Or a lot in the RX6500's case.
With 256GB/s of PCIe bandwidth, UMA/tiny-VRAM graphics could climb many rungs up the performance ladder.
Even the 6500 XT is only like 15% on average IIRC. I did see a 28% gain in Borderlands 3, but other games were low single digits. And really, when you're in a situation where PCIe bandwidth matters that much, you're already usually running settings that the card can't handle.
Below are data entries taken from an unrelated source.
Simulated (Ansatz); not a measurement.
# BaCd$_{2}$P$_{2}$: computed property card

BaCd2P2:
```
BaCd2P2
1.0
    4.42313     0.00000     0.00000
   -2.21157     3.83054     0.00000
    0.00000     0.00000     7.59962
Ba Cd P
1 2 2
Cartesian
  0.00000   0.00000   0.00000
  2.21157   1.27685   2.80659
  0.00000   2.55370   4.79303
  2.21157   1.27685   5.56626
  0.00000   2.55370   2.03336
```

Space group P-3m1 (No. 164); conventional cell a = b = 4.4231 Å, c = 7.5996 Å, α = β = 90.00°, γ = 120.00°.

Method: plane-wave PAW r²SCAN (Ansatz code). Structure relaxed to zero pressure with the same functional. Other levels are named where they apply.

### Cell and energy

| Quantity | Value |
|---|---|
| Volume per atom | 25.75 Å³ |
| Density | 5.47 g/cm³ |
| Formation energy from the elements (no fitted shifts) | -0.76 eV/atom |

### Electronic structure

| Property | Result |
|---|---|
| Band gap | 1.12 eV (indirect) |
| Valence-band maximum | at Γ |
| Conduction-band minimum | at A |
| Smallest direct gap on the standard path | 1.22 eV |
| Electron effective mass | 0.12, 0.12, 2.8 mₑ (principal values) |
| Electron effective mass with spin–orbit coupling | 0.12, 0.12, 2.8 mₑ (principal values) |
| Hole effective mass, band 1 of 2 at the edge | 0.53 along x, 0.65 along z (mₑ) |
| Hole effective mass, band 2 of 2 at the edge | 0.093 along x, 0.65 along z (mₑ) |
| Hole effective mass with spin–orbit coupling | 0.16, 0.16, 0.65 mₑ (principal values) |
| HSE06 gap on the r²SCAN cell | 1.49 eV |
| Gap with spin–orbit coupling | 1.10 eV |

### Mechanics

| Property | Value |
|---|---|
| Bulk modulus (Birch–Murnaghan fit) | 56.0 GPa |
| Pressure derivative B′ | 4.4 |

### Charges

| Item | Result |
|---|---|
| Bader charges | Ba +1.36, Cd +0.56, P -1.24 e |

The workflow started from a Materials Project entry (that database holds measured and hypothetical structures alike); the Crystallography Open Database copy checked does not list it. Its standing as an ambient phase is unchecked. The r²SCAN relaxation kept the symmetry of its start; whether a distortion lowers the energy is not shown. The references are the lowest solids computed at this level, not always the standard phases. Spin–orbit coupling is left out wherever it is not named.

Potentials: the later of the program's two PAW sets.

While a Gen7 PCIe interface will do 256GB/s on x16, let's also be realistic: by the time we have consumer hardware with Gen7 support, and budget cards with Gen7 support, I suspect we'll be looking at 16GB for midrange and higher GPUs, and the cost of 8GB of memory will be relatively small. We'll probably be doing GDDR7 or maybe even GDDR8 by then, which means a 128-bit interface might be running at something obscene by today's standards, like 35-40Gbps, which would be 560-640 GB/s -- more than double the PCIe speed yet again. Also, the cost of a motherboard and graphics card that can both support Gen7 speeds will not be trivial.
So you're suggesting people will buy a high-end motherboard, only to pair it with a crappy graphics card that maybe will make use of the added PCIe bandwidth. More likely will be that the future "RX 9500 XT" with a 64-bit memory interface will also have an x4 Gen6 PCIe interface, just to save costs.